Pittsburgh Steelers running back Le’Veon Bell gets talked a lot around here, and rightfully so. He accounts for more of the team’s offense than anybody else, setting a new franchise mark for yards from scrimmage just last year. This year, he is already averaging over 100 yards on the ground per game, going north of that mark in three of his five games played.
Beyond that, though, is the simple fact that he is just a treat to watch. You get the sense that he is the sort of player you want to relish in being able to see in his prime, right now, because not many players of this sort come around very often, who combine an impressive skill set with very tangible success.
This is my way of justifying yet another film study of Bell, highlighting some of his key plays from Sunday’s loss to the Chiefs, but I suspect there won’t be many complaints.
The first play I want to look at is the opening carry of the Steelers’ second possession, on which the All-Pro back picked up five yards off the right side. Following the zone blocking stretched out in front of him, Bell escaped initial penetration before cutting up into the B gap. After about three yards, he took a hard cut to his left that saw two defenders spill to the ground in front of him. Put simply, the man has some of the prettiest five-yard gains you’ll see in the league today.

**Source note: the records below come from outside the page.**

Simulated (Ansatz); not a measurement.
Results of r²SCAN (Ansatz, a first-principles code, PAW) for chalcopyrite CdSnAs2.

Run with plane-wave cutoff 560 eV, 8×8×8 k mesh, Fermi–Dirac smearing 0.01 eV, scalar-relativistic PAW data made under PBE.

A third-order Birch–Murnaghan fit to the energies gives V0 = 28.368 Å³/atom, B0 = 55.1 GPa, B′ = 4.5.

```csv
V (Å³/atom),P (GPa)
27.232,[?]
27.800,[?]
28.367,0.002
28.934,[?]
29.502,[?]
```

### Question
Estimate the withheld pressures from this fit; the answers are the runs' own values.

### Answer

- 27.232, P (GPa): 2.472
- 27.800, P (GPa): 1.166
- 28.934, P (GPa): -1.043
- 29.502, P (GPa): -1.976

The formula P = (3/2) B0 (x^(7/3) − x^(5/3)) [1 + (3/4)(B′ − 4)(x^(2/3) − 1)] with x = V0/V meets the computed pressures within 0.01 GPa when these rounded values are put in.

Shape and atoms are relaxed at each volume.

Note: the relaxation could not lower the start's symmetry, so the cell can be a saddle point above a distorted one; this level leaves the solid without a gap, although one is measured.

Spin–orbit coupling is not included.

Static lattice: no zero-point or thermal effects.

Skipping ahead about a quarter, the Steelers tried turning the ball over to the run game on a drive that consisted of seven rushes and one pass negated by a penalty. Bell picked up six on the second carry of that drive, this time harnessing his vision and patience to find the opportune lane. The cut that he pulled on Derrick Johnson just outside the hash marks to pull back inside is something a lot of backs just can’t do.
That run, and the subsequent one for seven yards, was built upon the tone set by the first play of that drive, a 21-yard run up the middle on which he was able to catch the sideline for extra yardage at the second level. He got just the block he needed from his fullback, but he finished the run with authority, putting the safety on his back as he went out of bounds.
Late in the third quarter, it was Bell’s second run of double-digit yardage, as he picked up 11 yards up the middle again, following his fullback, who sealed off Johnson again to create a sliver of daylight off the right side C gap. A stiff arm from Bell on the first defender bought him several extra yards out as he exploded out of the hole.
The third-year back ripped off his longest run of the season early in the fourth, a 42-yarder on which he had to be caught from behind by a cornerback to be prevented from scoring 13 yards shy of the end zone.
Were it not for the fullback’s initial block on that cornerback, however, the whole run likely never happens. This was the famous power counter the Steelers have run with great effect, with David DeCastro sticking to his block on the pull and Roosevelt Nix allowing Bell to cut inside before hitting the sideline.
Once there, he provided a stiff arm for one defender and a juke for another before it was off to the races, though it was a race he lost. After all, if Bell had elite ability in every facet of the game, it just wouldn’t be fair. As it is, the level of fairness to opposing teams with him on the field is already seemingly up for debate.
Late in the game, Bell collected one of his few receptions for just seven yards, but they were yards well earned. After chipping at the end, the back settled into the flat for the check down knowing the safety would be closing. As a consequence, Bell put him into the ground with a forceful stiff arm, gaining nine yards after that, with four behind the line of scrimmage.